With NumPy arrays: In machine learning and AI applications, data (e.g., images, neural network weights, text documents) are typically represented as data structures containing NumPy arrays. When using NumPy arrays, the speedups are impressive.

The fact that the Ray bars for deserialization are barely visible is not a mistake. This is a consequence of the support for zero-copy reads (the savings largely come from the lack of memory movement).

Note that the biggest wins are with deserialization. The speedups here are multiple orders of magnitude and get better as the NumPy arrays get larger (thanks to design goals 1, 3, and 4). Making deserialization fast is important for two reasons. First, an object may be serialized once and then deserialized many times (e.g., an object that is broadcast to all workers). Second, a common pattern is for many objects to be serialized in parallel and then aggregated and deserialized one at a time on a single worker making deserialization the bottleneck.

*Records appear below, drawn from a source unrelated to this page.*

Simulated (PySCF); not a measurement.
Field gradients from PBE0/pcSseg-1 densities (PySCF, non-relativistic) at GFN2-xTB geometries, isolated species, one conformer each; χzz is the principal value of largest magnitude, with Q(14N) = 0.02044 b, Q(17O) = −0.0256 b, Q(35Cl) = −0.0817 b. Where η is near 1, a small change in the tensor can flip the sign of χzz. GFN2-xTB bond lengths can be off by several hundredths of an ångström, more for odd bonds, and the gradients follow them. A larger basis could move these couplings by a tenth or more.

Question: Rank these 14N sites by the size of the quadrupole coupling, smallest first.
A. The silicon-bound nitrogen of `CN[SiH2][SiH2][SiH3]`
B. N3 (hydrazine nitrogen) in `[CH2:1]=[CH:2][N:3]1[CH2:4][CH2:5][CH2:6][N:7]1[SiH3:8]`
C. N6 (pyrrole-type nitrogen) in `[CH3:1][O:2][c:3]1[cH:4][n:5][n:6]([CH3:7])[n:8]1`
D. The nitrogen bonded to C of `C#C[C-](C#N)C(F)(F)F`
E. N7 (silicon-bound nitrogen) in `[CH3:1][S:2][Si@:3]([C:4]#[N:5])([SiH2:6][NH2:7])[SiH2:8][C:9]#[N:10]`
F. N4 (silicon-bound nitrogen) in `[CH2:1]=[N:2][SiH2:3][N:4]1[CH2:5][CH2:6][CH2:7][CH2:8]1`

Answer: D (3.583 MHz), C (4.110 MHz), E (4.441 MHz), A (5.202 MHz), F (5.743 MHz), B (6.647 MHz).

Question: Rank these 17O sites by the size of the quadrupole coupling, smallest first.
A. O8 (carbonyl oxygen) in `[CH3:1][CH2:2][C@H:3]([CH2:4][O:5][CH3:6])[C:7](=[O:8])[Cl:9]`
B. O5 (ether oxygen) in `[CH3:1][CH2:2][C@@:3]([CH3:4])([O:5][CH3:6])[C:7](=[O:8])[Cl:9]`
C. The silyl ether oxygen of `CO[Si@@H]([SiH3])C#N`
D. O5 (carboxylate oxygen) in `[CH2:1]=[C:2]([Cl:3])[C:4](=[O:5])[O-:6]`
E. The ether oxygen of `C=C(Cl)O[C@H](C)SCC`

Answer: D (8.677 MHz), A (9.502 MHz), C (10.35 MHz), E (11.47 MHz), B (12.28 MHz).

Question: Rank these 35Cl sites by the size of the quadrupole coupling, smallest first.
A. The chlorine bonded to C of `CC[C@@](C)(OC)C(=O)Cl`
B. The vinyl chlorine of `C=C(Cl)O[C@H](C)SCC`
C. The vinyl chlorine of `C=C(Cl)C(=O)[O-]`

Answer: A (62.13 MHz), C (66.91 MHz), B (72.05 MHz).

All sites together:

Without NumPy arrays: When using regular Python objects, for which we cannot take advantage of shared memory, the results are comparable to pickle.

These are just a few examples of interesting Python objects. The most important case is the case where NumPy arrays are nested within other objects. Note that our serialization library works with very general Python types including custom Python classes and deeply nested objects.

The API

The serialization library can be used directly through pyarrow as follows. More documentation is available here.

x = [(1, 2), 'hello', 3, 4, np.array([5.0, 6.0])]
serialized_x = pyarrow.serialize(x).to_buffer()
deserialized_x = pyarrow.deserialize(serialized_x)

It can be used directly through the Ray API as follows.

x = [(1, 2), 'hello', 3, 4, np.array([5.0, 6.0])]
x_id = ray.put(x)
deserialized_x = ray.get(x_id)

Data Representation

We use Apache Arrow as the underlying language-independent data layout. Objects are stored in two parts: a schema and a data blob. At a high level, the data blob is roughly a flattened concatenation of all of the data values recursively contained in the object, and the schema defines the types and nesting structure of the data blob.

Technical Details: Python sequences (e.g., dictionaries, lists, tuples, sets) are encoded as Arrow UnionArrays of other types (e.g., bools, ints, strings, bytes, floats, doubles, date64s, tensors (i.e., NumPy arrays), lists, tuples, dicts and sets). Nested sequences are encoded using Arrow ListArrays. All tensors are collected and appended to the end of the serialized object, and the UnionArray contains references to these tensors.

To give a concrete example, consider the following object.

[(1, 2), 'hello', 3, 4, np.array([5.0, 6.0])]

It would be represented in Arrow with the following structure.

UnionArray(type_ids=[tuple, string, int, int, ndarray],
           tuples=ListArray(offsets=[0, 2],
                            UnionArray(type_ids=[int, int],
                                       ints=[1, 2])),
           strings=['hello'],
           ints=[3, 4],
           ndarrays=[<offset of numpy array>])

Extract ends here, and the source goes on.